"The present government has much to answer when it comes to right of privacy of citizens. They are are now trying to do it everywhere what was happening in one state. Both Modi and Amit Shah are now here.
"It is not confined to one person. It is much deeper. The practice that they had adopted in Gujarat, they want to carry it out now every where," party spokesperson Anand Sharma told reporters at the All India Congress Committee office in Delhi.
He had also justified his remarks in an interview, claiming that senior opposition leaders' phones are being "tapped" and surveillance is being carried on them.
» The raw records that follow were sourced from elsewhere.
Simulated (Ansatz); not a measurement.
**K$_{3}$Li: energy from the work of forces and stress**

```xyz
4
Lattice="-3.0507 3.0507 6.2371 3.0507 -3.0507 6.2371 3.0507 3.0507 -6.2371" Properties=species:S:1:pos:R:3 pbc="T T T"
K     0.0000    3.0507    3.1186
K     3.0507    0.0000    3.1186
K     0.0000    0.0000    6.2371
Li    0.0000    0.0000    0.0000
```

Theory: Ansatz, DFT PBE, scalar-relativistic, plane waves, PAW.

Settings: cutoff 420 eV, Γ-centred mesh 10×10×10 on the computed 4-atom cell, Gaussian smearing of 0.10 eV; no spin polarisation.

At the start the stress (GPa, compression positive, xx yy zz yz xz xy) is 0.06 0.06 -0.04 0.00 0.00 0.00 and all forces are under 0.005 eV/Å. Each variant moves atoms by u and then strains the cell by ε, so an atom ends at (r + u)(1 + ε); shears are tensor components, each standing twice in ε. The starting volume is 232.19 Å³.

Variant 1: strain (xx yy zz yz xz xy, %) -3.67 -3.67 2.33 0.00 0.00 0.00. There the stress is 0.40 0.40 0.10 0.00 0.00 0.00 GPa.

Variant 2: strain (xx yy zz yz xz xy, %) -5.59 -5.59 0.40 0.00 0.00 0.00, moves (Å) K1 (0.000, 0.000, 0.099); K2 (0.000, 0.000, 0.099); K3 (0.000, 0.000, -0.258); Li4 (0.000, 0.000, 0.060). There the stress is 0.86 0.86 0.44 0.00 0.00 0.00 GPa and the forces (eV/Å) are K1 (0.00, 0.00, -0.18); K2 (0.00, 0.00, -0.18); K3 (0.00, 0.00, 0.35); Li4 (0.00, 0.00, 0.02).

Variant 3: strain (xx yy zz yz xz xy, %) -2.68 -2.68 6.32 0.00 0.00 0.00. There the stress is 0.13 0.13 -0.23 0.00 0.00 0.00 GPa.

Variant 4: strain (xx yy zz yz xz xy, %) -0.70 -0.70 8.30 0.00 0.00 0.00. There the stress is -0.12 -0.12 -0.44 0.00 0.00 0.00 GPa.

Asked whether he has any proof to back his allegation, Sharma said, "letters are not sent for phone tapping to polical leaders, judges and others...It can be proved only if the Prime Minister, Home Minister give letters to Opposition leaders regarding their phone tapping."
In Hyderabad, the BJP trashed the Congress allegation of snooping on Rahul Gandhi, saying the opposition party was bereft of issues and raking up non-issues.
"This is absolutely an atrocious charge by Congress and there is nobody snooping. Congress people don't know where Rahul is. So, how we will snoop. That's not the issue," Union Environment Minister Prakash Javadekar told reporters.
He was reacting to a query over the Congress accusing the Narendra Modi government of carrying out "political espionage" and "snooping" following the visit of a Delhi Police team to Gandhi's residence.
"It's a routine police procedure to which they (Congress) are over-reacting. I think Congress has lost the plot, and they are bereft of any issue. They have no public issue and therefore they are raising such issues which are non-issues," the senior BJP leader asserted.